The US Navy is moving a second aircraft carrier, USS Ronald Reagan, to the Korean Peninsula where it will conduct dual-carrier training drills with the USS Carl Vinson, defence officials said. After completing a maintenance period and sea trials in Yokosuka, Japan, the USS Ronald Reagan departed for the Korean Peninsula on Tuesday, the officials told CNN on Thursday.
"Coming out of a long in-port maintenance period we have to ensure that Ronald Reagan and the remainder of the strike group are integrated properly as we move forward," Rear Admiral Charles Williams said in a statement.
Once it arrives in the region, the carrier will conduct a variety of training exercises but primarily focus on certifying its ability to safely launch and recover aircraft.
The 1,092-foot Reagan carries a crew of 4,539 and is equipped with roughly 60 aircraft, according to the Navy. It was commissioned in 2003 and cost about $8.5 billion.

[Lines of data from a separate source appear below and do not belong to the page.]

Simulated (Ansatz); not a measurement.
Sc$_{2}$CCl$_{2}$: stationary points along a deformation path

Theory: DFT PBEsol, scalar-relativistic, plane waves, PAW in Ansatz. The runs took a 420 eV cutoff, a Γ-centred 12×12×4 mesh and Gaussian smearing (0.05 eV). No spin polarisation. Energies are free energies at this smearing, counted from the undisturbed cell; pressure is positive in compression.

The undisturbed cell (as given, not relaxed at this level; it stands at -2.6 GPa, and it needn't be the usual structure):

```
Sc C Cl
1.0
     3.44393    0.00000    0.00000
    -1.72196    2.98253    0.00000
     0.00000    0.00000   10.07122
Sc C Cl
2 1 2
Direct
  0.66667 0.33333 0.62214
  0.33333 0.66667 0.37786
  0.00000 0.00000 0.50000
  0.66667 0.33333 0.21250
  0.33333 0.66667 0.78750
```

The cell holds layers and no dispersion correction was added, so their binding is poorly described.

The USS Carl Vinson arrived at the Korean Peninsula late April as a show of force in advance of a long-anticipated sixth nuclear test from the North Korean government, reports CNN.
On Sunday, Pyongyang launched a KN-17 missile that achieved an altitude of more than 1,000 miles, which according to the North Koreans, is by far their longest reach yet in their missile test programme.